Once we agree that expectations are a good idea, there needs to be follow-up and continual feedback to compare performance to these expectations. This continuous feedback is the responsibility of the leader or manager but the person held accountable must be the direct report. It is their performance and therefore they must have a plan to demonstrate how well they are tracking to meet or exceed these expectations.

Accountability - Advocate for your People

Often leaders are asked to recommend someone who reports to them for a promotion, an increase in pay, recognition for a job well done or some other honor or accolade.  As a leader, if you have not been in this position, you will be.  Though we do not always realize the impact of this situation, I have found that advocating for your people has a large impact that is more far reaching than one understands. 

When you have a deserving individual who reports to you, it is critical that you make the best case for their selection.  Let’s use a promotion as an example, though almost any type of recognition demands the same attention.  When one of your direct reports has gone above and beyond the call of duty to contribute to the success of your team, they deserve your best effort to be recognized in an appropriate fashion.  If they have demonstrated their capability for greater responsibility, you must take up their case for promotion.

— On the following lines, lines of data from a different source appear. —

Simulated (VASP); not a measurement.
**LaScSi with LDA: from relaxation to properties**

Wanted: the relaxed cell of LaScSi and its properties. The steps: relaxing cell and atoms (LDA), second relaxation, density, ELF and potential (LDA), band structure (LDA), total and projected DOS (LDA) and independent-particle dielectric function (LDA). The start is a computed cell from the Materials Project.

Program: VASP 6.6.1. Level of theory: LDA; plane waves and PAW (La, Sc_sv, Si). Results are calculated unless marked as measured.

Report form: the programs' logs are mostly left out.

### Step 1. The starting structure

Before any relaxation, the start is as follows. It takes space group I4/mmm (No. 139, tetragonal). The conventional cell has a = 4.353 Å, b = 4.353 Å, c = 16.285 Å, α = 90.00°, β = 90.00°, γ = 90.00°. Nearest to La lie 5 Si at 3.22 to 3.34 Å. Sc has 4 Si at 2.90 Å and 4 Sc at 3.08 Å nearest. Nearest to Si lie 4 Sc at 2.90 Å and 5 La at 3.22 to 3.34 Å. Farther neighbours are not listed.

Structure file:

As a leader rises in the ranks of their company and responsibility their assessment is based more on their ability to recognize and cultivate talent than their skills at the operational level.  Amazingly, many leaders fail to see this and short circuit their success.  Whether it is due to personal dislike, envy, that someone reporting to them is more capable than they are, or the inability to recognize potential, when leaders fail to step up, their higher leadership takes notice.  The alternative is also true.  When your direct reports are selected for higher positions and excel, in good organizations, you are also rewarded.  The best leaders surround themselves with talent, develop that talent and reward it with additional responsibility.  

Accountability - Make your direct report responsible

Every manager and every employee should sit down each year, at a minimum and agree on expectations for the job.  These expectations should include “The What” expectations.  One can define these as the actions that need to get done, such as reaching a sales goal or a level of profitability.  This agreement should also include “The How” expectations.  These could cover issues like how you will interact with customers, responsiveness, timeliness of reporting, interactions with internal employees and a host of other expectations.

The setting of expectations, including “How” and “What” is the most powerful of actions that can be taken by a manager to drive performance in a company.  It is also one of the most underused.  We often see goals that include only the “What” with no attention to the “How” and yet, employees are often evaluated on these ill-defined goals.  We often hear that “These are long time employees; they know what they are supposed to be doing.”  After ignoring the important step of setting expectations, company executives are often surprised that their evaluation system is broken or weak.  Should they be surprised when they have allowed managers to skip the initial step of setting expectations but require conversations around how well direct reports are meeting these surprise expectations?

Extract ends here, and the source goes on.